Hawking radiation as perceived by different observers (ERE2011 proceedings)
Luis C. Barbado, Carlos Barcel\'o, Luis J. Garay

TL;DR
This paper investigates how different observers perceive Hawking radiation near a black hole, revealing that free-falling observers can detect radiation at the horizon due to Doppler effects, challenging previous assumptions.
Contribution
It introduces an effective-temperature function to analyze observer-dependent perceptions of Hawking radiation in a dynamic vacuum state.
Findings
Free-falling observers perceive Hawking radiation at the horizon.
Diverging Doppler shift explains perception of radiation by free-fall observers.

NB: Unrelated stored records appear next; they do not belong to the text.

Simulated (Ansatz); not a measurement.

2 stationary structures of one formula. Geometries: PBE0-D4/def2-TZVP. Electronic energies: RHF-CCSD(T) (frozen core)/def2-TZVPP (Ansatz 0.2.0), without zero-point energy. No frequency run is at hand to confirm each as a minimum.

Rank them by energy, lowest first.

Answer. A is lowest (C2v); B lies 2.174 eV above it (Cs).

The vacuum state is modeled as non-stationary to mimic realistic black hole formation.
Abstract
We study the perception of Hawking radiation by different observers outside a black hole. The analysis is done in terms of an effective-temperature function that varies along the trajectory of each observer. The vacuum state of the radiation field is chosen to be non-stationary, so as to mimic the switching-on of Hawking radiation that would appear in a real black hole collapse. We analyse how this vacuum is perceived by observers staying at a fixed radius, by observers coming in free-fall from radial infinity at different times, and by observers in free-fall released from finite radial positions. Results found have a compelling physical interpretation. One main result, at first unexpected, is that in general free-falling observers do perceive particle emission by the black hole when crossing the event horizon. This happens because of a diverging Doppler shift at the event horizon.